Bush Dedicates D-Day Memorial
President Bush marked the 57th anniversary of the allied invasion of Normandy by dedicating the National D-Day Memorial in Bedford, Va.
"Our shared values and experience must guide us now," Mr. Bush said.
On June 6, 1944, D-Day, 156,000 soldiers from the United States and 11 other countries formed the largest armada in history to breach Adolf Hitler's Atlantic Wall on the northern coast of France.
Bedford is the site of the new memorial of concrete and polished granite because, in the Normandy campaign, the Virginia town of 3,400 people lost 23 of the 35 soldiers it had sent overseas. It was the highest per-capita loss for any U.S. community.
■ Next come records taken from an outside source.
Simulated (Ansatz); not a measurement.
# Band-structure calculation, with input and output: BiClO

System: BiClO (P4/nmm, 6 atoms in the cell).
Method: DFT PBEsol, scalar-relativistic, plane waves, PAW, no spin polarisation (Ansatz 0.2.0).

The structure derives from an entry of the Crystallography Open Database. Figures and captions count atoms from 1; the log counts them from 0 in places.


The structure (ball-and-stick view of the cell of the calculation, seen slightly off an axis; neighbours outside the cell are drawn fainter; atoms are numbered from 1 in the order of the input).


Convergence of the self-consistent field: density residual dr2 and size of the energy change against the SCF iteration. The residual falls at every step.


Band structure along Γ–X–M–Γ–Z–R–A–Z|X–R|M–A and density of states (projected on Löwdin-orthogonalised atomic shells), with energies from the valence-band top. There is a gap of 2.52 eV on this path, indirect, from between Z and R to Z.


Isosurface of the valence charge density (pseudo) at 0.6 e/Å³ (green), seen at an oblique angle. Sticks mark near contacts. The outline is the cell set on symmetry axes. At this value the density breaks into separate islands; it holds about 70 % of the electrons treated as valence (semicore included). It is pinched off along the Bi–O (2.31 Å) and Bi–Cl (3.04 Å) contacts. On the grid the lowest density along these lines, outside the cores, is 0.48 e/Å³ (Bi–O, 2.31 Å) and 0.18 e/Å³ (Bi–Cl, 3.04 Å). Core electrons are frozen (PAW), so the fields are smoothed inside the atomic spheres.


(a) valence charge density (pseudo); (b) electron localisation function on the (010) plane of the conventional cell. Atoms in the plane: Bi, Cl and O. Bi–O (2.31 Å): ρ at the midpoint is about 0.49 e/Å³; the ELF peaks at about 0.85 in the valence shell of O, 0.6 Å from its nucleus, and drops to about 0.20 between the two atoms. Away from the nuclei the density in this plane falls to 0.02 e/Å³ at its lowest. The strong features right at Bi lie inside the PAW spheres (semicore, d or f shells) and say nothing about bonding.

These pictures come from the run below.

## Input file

D-Day vets say this is their last great reunion. The stark granite arch memorial and bronze statues of soldiers hitting and dying on the beach brings back a flood of memories for Bob Slaughter, who landed on Omaha beach.
"The worst thing was those bodies. They were washing in the surf -hundreds of them - and many of them with blood stained shirts," said Slaughter, who was a leader of the effort to build the memorial.
In his remarks, Mr. Bush said: "Our presence here 57 years removed from that event gives testimony to how much was gained and how much was lost.
"What was gained that first day was a beach and then a village and then a country. And in time, all of Western Europe would be freed from fascism and its armies."
The president spoke in front of the memorial's dramatic bronze sculpture of soldiers clawing their way up a wall. Before him spread a stone beach and shallow pool where another bronze soldier advanced through chest-high water while a buddy lay dying in the sand, his Bible at his head.
Mr. Bush saluted World War II's "scared and brave kids, by the thousands, who kept fighting and kept climbing."
"Free societies in Europe can be traced to the first footprints on the first beach on June 6, 1944," he said.
Aides hoped the speech would set the stage for Bush's first trip to Europe as president. He leaves Monday night for a weeklong trip to Madrid; Warsaw; Brussels, Belgium; Ljubljana, Slovenia; and Goteborg, Sweden.
Bush traveled to Bedford with 98-year-old Sen. Strom Thurmond of South Carolina, who participated in the 82nd Airborne Division landing at Normandy.
"At ease," the commander in chief instructed his audience of 15,000 people, many of them World War II veterans with small American flags poking from their pockets, who waited for hours under a wilting sun.
The British and French ambassadors to the United States also participated in the ceremony, each saluting the power of international cooperation that the 1944 liberation of France represented.
"France does not forget and I want to express my country's profound gratitude to all the veterans who risked their lives in that great battle," said Francois Bujon de l'Estang of France.
Bedford's $13.6 million monument, paid for entirely by donations, sits on 88 acres of pastureland about 25 miles eas of Roanoke.
The structure aims to evoke the Normandy landing with an architectural representation of a Higgins boat entering the small wading pool where sporadic sprays of water represent German fire.
"Overlord," code name for the invasion, is inscribed on a granite arch that stands 44 feet, 6 inches high representing June 6, 1944 and is colored black and white like Allied airplanes.
Surrounding the arch are flags the countries that participated in the invasion: Britain, France, Australia, the Czech Republic, Belgium, Canada, Greece, Netherlands, New Zealand, Norway, Poland and the United States.